"We have a ways to go, but we are getting close," McCain told his cheering supporters.
Stressing his aspiration to follow in the footsteps of former President Ronald Reagan, McCain sought to further bolster his credentials among Republican voters.
"It shows one thing. I'm the conservative leader who can unite the party," the Arizona senator told the Associated Press of his Florida victory.
The Florida vote was also one of the first where those casting ballots had to be registered party members, making it one of the first closed primaries to fully test the support of party faithful -- a group that McCain had struggled with in the past.
"This win in a closed primary will do a lot to cement John McCain in the eyes of a lot of people as the frontrunner," Chris Cillizza of Washingtonpost.com said. "It puts him in the driver's seat going into Super Tuesday."
According to AP exit polls, Florida Republican voters were split based on ideology, with McCain winning 4 in 10 moderates and Romney winning 4 in 10 conservatives.
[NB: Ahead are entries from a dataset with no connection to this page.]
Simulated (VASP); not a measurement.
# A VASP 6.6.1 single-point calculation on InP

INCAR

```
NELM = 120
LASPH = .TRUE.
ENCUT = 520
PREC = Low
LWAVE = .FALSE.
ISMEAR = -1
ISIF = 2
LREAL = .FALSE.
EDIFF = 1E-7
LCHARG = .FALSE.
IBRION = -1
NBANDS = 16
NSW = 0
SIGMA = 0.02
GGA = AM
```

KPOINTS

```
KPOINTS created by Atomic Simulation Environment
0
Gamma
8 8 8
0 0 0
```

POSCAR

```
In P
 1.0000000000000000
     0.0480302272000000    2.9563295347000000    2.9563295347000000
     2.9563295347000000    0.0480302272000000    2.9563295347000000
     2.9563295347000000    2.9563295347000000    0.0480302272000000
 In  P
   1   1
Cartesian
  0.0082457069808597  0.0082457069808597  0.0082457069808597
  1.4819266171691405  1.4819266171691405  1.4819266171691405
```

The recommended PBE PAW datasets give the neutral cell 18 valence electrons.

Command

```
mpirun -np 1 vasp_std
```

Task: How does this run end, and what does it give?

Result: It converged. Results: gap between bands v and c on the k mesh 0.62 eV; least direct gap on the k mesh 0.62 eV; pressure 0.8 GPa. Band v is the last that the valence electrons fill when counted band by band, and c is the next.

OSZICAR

"We are seeing a fracture emerge in the Republican Party," Stuart Rothenberg of the Rothenberg Political Report told the NewsHour Tuesday night. "McCain keeps winning the same kind of voters, but he did attract enough conservatives to put him over the top."
For former New York City Mayor Rudy Giuliani, who had campaigned heavily in Florida for weeks ahead of Tuesday's vote and spent some $3 million in advertising in the state, a third-place performance appeared to spell the end of his campaign.
Giuliani garnered some 15 percent of the vote and when he spoke to his supporters he notably used the past tense to discuss his campaign.
"We ran a campaign that was uplifting," Giuliani said Tuesday night in Orlando, Fla. "Win or lose our work is not done, because leaders dream of a better future and then work to bring it into reality."
By 10p.m. EST, as McCain spoke with his supporters in Miami, news organizations began reporting that Giuliani would drop out of the race on Wednesday and throw his support to McCain.
The results were also a major blow to the Romney camp, which had led in Florida until the final days of the campaign, when several key Republican officials publically backed McCain.
In the lead-up to the Florida vote, Romney and McCain had taken sharper aim at one another.
Romney blasted McCain for pushing campaign finance reform, his support of President Bush's immigration reform bill and his backing of an energy bill that he said would have driven up consumer costs.
"If you ask people, 'look at the three things Senator McCain has done as a senator,' if you want that kind of a liberal Democrat course as president, then you can vote for him," Romney told campaign workers. "But those three pieces of legislation, those aren't conservative, those aren't Republican, those are not the kind of leadership that we need as we go forward."
In conceding defeat, Romney repeated his accusation that the national political system was "broken" and his campaign would change this.
"We are not going to change Washington by sending the same people back just to sit in different chairs. I think it is time for the politicians to leave Washington and for the citizens to take over," Romney told cheering supporters in St. Petersburg, Fla.
For former Arkansas Gov. Mike Huckabee, a fourth place finish appeared to do little to dampen his long-shot campaign for the presidency.
"We are playing all nine innings of this ballgame," Huckabee told supporters in Missouri. "I am not sure everybody is going to be there," Huckabee said in a thinly veiled swipe at Giuliani, "but I am sure going to be there."
On the Democratic side, Sen. Hillary Clinton hoped to get a largely public relations boost from receiving the most votes in the devalued Democratic primary. The national party stripped the state of all of its delegates for moving up its primary date and the candidates agreed to not actively campaign in the state.
That said, Clinton arrived in the state Tuesday to thank her supporters. She had been leading in the state by 20 points in most polls and campaign officials had hoped the vote would give her a boost following the drubbing they took in South Carolina on Saturday.
Clinton appeared in front of a raucous room of supporters outside Fort Lauderdale, thanking them "for their vote of support," adding she would push for the full complement of 185 delegates to be seated at the convention.
Obama, who said he would not campaign in Florida, attempted some humor to respond to the news of Clinton's victory.